Yuri Bittencourt
Yuri Bittencourt

Reputation: 121

Operator evaluation order in C, how exactly do they work?

I have several doubts about the order of evaluation of the operators, in this first example, both variable A and variable B can be executed first against this expression

#include <stdio.h>

int main(void)
{
    int A = 5, B = 3;
    int c = a + b;   // Can any of the variables be executed first, 
                     // depending on the compiler ?
    return 0;
}

In this example, it may have side effects if function g modifies variable A

#include <stdio.h>

int main(void)
{
    int A = 5, B = 3
    int c = f(A) + g(B);
    return 0;
}

Comparison operators, such as the > operator, don't have an order for their operands?

#include <stdio.h>

int main(void)
{
    int A = 5, B = 3
    int c = f(A) > g(B);
    return 0;
}

One more example now, using the operator ,

#include <stdio.h>

int main(void)
{
    int A = 5, B = 3
    int c = f(A, B);
    return 0;
}

In short, all these examples I gave, the order of evaluation, will it depend on the compiler?

Upvotes: 0

Views: 200

Answers (1)

Lundin
Lundin

Reputation: 213799

The formal (but quite unhelpful) definition is found in C17 6.5/3:

The grouping of operators and operands is indicated by the syntax. Except as specified later, side effects and value computations of subexpressions are unsequenced.
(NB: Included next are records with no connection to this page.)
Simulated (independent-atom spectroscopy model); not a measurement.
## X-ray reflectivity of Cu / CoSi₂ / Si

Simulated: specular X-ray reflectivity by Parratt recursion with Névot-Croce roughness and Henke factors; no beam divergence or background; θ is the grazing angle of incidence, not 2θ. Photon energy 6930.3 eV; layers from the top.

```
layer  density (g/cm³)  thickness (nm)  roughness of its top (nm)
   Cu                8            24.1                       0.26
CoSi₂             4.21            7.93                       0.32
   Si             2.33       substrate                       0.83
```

This single, crappy sentence is the very definition of operator precedence and order of evaluation both. We can and should go back to read C99 6.5/3 in order to find far more well-written, previously normative text:

Except as specified later (for the function-call (), &&, ||, ?:, and comma operators), the order of evaluation of subexpressions and the order in which side effects take place are both unspecified.

The meaning is the same though. Regarding order of evaluation, the "side effects and value computations of subexpressions are unsequenced" part of the current C standard means that for most operators with more than one operand (as well as function argument lists) the order of evaluation is unspecified behavior.

Which does indeed mean that the order depends on the compiler, may be undocumented and should not be relied upon. It even means that the same compiler is allowed to change the ordering on case to case basis in the same program! So given the code f(a) + f(b); f(a) + f(b);, it may even be executed as f(a) f(b) f(b) f(a) if the compiler likes to do so.

The only (non-unary) operators that have a well-defined order of evaluation are &&, ||, ?: and ,.